We are internationalists on the basis of our solidarity as members of the human race.  As internationalists we seek the emancipation of mankind. The human race is divided into nations. Therefore we stand for the self-determination of nations. The right of nations to self-determination was the basis of the 18th century American Revolution. It was formally proclaimed as a democratic principle in 1789 in the French Revolution's Declaration of the Rights of Man. It is now a basic principle of international law, enshrined in the United Nations Charter. As democrats and internationalists, we assert the right of those nations that wish it to have their independence, sovereignty and a nation state of their own, so that they may relate to one another internationally on the basis of equal rights with other nations.  The democratic principle of internationalism does not mean that we are called upon to urge people of other nations to assert their right to self-determination; but that we respect their wishes and show solidarity with them if they decide to do that. It is as true of the life of nations as of individuals that separation, mutual recognition of boundaries, and mutual respect - i.e. political equality, neither dominance nor submission - are the prerequisite of free and friendly cooperation, of internationalism. In other words, good fences make good neighbours. Political integration, subsuming existing independent states into a larger supranational whole, is the opposite of this.



NATIONS EXIST AS COMMUNITIES BEFORE NATONALISMS AND NATION STATES.

To analyse nations and the national question in terms of "nationalisms" is philosophical idealism, looking at the mental reflection rather than the thing it reflects. Nations evolve historically as stable, long-lasting communities of people, sharing a common territory and language and the common culture and history that arise from that. On this basis the
solidarities, mutual identification and mutual interests that distinguish a people from its neighbours, develop.  Some nations are ancient, some young, some in the process of being formed.  Like all human groups, for example the family, clan, and tribe, they are fuzzy at the edges. No neat definition will encompass all cases. The empirical test is to ask people themselves. If they have passed beyond the stage of kinship society where the political unit is the clan or tribe, people will invariably know what nation they belong to. That is the political and democratic test too. If enough people in a nation wish to establish their own independent state, they should have it, for democracy can exist normally only at the level of the national community and the nation state. The reason is that it is principally within the national community that there exists sufficient solidarity and mutuality of identification and interest to overcome other social divisions and induce minorities freely to consent to majority rule, and obey a common government.  Such mutual identification and solidarity characterise the "demos", the collective "we," that constitutes a people possessing the right of national self-determination. They underlie a people's sense of shared citizenship and allegiance to a government as 'their' government, possessing democratic legitimacy, and their willingness to finance that government's tax and income-transfer system, thereby tying the richer and poorer regions and social classes of particular nation states together. When people speak of the "common good" that it is the duty of the state to uphold and advance, it is the community of the nation, "demos", people, whose welfare is referred to.  The solidarities that exist within nations do not exist between nations, although other solidarities may exist, such as international solidarity, which becomes more important with time, as modern communications, trade, capital movements and common environmental problems link all nations together in international interdependence in today's global village.

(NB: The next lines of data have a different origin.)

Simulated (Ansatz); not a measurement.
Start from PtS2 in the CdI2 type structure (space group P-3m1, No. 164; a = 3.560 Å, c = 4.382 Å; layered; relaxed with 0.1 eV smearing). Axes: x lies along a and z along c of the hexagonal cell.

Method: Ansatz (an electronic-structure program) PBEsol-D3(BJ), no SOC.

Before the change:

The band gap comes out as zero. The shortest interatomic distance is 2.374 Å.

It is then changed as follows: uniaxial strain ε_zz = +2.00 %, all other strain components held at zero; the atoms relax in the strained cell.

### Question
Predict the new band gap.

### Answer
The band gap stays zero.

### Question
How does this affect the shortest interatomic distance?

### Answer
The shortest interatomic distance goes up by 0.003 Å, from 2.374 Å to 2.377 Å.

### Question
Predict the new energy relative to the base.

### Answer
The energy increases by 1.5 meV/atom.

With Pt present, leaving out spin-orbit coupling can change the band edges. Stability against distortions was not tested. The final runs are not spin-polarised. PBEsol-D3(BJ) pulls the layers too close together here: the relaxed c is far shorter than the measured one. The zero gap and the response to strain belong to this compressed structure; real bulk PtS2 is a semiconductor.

HUMANITY IS STILL AT  A RELATIVELY EARLY STAGE IN THE FORMATON OF NATON STATES.

Only a dozen or so contemporary nation states are more than a few centuries old. The number of member states of the United Nations has grown from some 60 in 1946 to nearly 200 today. The number of European states has grown from 30 to 50 since 1989. This process is not ended, even in Western Europe, where people have been at the business of nation state formation for centuries. It is ongoing in Eastern Europe. It has scarcely begun in Africa and Asia, where the bulk of mankind lives, where most people still form part of clan-tribal societies, and where state boundaries were drawn by the colonial powers, with little consideration for the wishes of indigenous peoples. There are over 6000 separate languages in the world. At their present rate of disappearance there should still be 600 or so left in a century's time. These will survive because, in each case, a million or more people speak them. There clearly are many embryonic nations. There are also long-established nations without nation states, which have a national identity but no independence - the Kurds, Palestinians, Chechens for example. A nation can keep its identity in servitude as well as freedom. Many new nation states, probably a couple of hundred or more, are likely to come into being during the 21st century. They will thereby acquire those two classical pillars of independent statehood: the sword and the currency - the monopoly of legal force over a territory and the monopoly of the issue of legal tender for that territory. A world of several hundred nation
states will be a world of several hundred national currencies.



THE RIGHT TO SELF-DETERMINATON OF NATIONS DOES NOT REQUIRE THAT A NATION MUST SEEK TO ESTABLISH A SEPARATE STATE.


Nations can co-exist amicably with other nations inside a multinational state, as for example the English, Welsh and Scots do within the British State. They can do this only if their national rights are respected and the smaller nations do not feel oppressed by the larger ones, especially culturally and linguistically. If that condition breaks down, political pressures are likely to develop to break-up the multinational state in question. The historical tendency seems to be for multinational states to give way to national ones, mainly because of the breakdown in solidarity between their component nations and the development of a feeling among the smaller ones that they are being put upon by the larger. Shared civic nationality is the political basis of multinational states, shared ethnic nationality the political basis of nation states. In both cases, if the state is a democratic one, all citizens will be equal before the law and the rights of minority nationalities in multinational states and of national minorities in nation states, will be equally respected. Historically, multinational federal states are all twentieth century
creations - the USSR, the Russian Federation, Czechslovakia, Yugoslavia, India, Pakistan, Nigeria, Malaysia etc. Several have lacked, or lack, the stability and popular legitimacy that comes from centuries of tradition. Some have already dissolved, others are likely to in time, as various peoples within them assert their right to national independence.



THE EUROPEAN UNION IS FUNDAMENTALLY UNDEMOCRATIC AND CANNOT BE DEMOCRATISED, BECAUSE THERE IS NO EU SOLIDARITY AND SUPRANATIONAL "COMMON GOOD" THAT IS SUPERIOR TO THAT OF ITS MEMBER STATES.


It is the absence in the EU of anything like the underlying national solidarity that binds Europe's nation states together which makes the EU project, and especially the euro-currency scheme, so problematic and therefore unlikely to endure. The EU is a creation of powerful political, economic and bureaucratic elites, without popular legitimacy and authority. It is directed from the top down rather than the bottom up and is fundamentally undemocratic.  There is no European "demos", no European people, bound together by solidarities like those that bind nations and nation states. Rather the EU is made up of a plurality of Europe's nations and peoples. There is therefore no EU "common good" comparable to that underlying each one of its component member states, whose achievement could be regarded as justifying the establishment at supranational level of state-like governmental institutions.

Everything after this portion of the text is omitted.